Press Release

Consumers’ Expectations Across Several Household Finance Measures Improve in November

December 11, 2017

NEW YORK—The New York Fed's Center for Microeconomic Data today released the  November 2017 Survey of Consumer Expectations which shows an increase in wage growth expectations and a decline in unemployment expectations. Households' expectations about both income and spending growth improved considerably. Expectations of year-ahead growth in government debt increased sharply.

The main findings from the November 2017 Survey are:


  • Median inflation expectations were unchanged at both the three-year (at 2.8%), and the one-year (at 2.6%) horizons.
  • Median inflation uncertainty—or the uncertainty expressed by respondents regarding future inflation outcomes—declined to series' lows at both horizons.
  • Median home price change expectations increased from 3.0% in October to 3.3% in November, exceeding its trailing 12-month average of 3.2%. Home price change uncertainty remained flat.
  • The median one-year ahead expected gasoline price change increased from 3.8% in October to 4.3% in November. Expectations for a change in the cost of college education increased from 6.6% to 8.0%, respectively.

Labor Market

  • Median one-year ahead earnings growth expectations rebounded from 2.1% in October to 2.6% in November, back to its level from July of this year. The increase was driven by respondents with less than a college education.   
  • Mean unemployment expectations—or the mean probability that the U.S. unemployment rate will be higher one year from now—retreated from 36.0% in October to 33.7% in November.
  • Both the mean perceived probability of losing one's job in the next 12 months and the mean probability of leaving one's job voluntarily in the next 12 months declined, from 15.3% to 13.5%, and 23.1% to 21.5%, respectively. The decline in the likelihood of job loss was broad-based across education and income groups, while the decrease in the likelihood of a voluntary departure was driven by those with incomes above $50,000.   
  • The mean perceived probability of finding a job (if one's current job was lost) increased from 57.7% to 60.1%, remaining well above its trailing 12-month average of 57.1%.

Household Finance

  • Median expected household income growth increased from 2.6% in October to 3.0% in November, its second consecutive rise after its sharp drop this September and a new series' high. The increase was broad-based across age, income and education groups.
  • Median household spending growth expectations improved from 2.8% in October to 3.6% in November, reaching a level well above the trailing 12-month average of 3.1%. The increase was broad-based across education and income groups.
  • The perceived change in credit availability compared to a year ago improved slightly in November, while expectations for year-ahead credit availability became slightly more polarized.
  • The average perceived probability of missing a minimum debt payment over the next three months decreased from 12.8 % in October to 12.5% in November.
  • The median expectation regarding year-ahead change in taxes (at current income level) remained flat at 2.3%.
  • The mean perceived probability that the average interest rate on saving accounts will be higher 12 months from now than it is today rose from 32.9% in October to 34% in November.
  • One-year-ahead expectations of the household's financial situation improved somewhat, with 42.2% of respondents expecting to be better off financially, compared to 40.9% in October and 37.7% a year ago.
  • The mean perceived probability that U.S. stock prices will be higher 12 months from now than they are today declined from 42.9% in October to 42.6% in November, slightly below its trailing 12-month average of 43.4%.
  • Median year-ahead expected growth in government debt increased sharply from 5.9% in October to 7.8% in November, a level not seen since November 2015.  
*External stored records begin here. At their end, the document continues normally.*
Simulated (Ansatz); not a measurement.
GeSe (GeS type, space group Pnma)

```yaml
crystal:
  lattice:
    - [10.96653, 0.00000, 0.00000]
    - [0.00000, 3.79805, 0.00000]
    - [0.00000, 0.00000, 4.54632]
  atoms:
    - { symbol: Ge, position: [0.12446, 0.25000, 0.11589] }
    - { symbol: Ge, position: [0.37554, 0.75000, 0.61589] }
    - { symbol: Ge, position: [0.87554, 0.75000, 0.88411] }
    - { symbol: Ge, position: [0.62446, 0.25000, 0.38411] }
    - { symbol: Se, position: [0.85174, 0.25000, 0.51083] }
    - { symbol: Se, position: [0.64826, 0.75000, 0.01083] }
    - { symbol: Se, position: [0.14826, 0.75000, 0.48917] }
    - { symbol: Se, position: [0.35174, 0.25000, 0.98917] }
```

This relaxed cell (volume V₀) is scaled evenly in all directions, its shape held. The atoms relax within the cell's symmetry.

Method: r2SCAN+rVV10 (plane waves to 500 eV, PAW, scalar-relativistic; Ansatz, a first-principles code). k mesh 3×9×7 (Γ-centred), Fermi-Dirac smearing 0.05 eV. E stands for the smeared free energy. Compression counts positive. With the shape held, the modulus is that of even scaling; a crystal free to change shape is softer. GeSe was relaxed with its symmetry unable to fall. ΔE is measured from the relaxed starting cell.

About the Survey of Consumer Expectations

The SCE contains information about how consumers expect overall inflation and prices for food, gas, housing and education to behave. It also provides insight into Americans' views about job prospects and earnings growth and their expectations about future spending and access to credit. The SCE also provides measures of uncertainty in expectations for the main outcomes of interest. Expectations are also available by age, geography, income, education and numeracy.

The SCE is a nationally representative, internet-based survey of a rotating panel of approximately 1,300 household heads. Respondents participate in the panel for up to twelve months, with a roughly equal number rotating in and out of the panel each month. Unlike comparable surveys based on repeated cross-sections with a different set of respondents in each wave, our panel allows us to observe the changes in expectations and behavior of the same individuals over time.

The survey is conducted on our behalf by The Demand Institute, a non-profit organization jointly operated by The Conference Board and Nielsen. The sampling frame for the SCE is based on that used for The Conference Board's Consumer Confidence Survey (CCS). Respondents to the CCS, itself based on a representative national sample drawn from mailing addresses, are invited to join the SCE internet panel.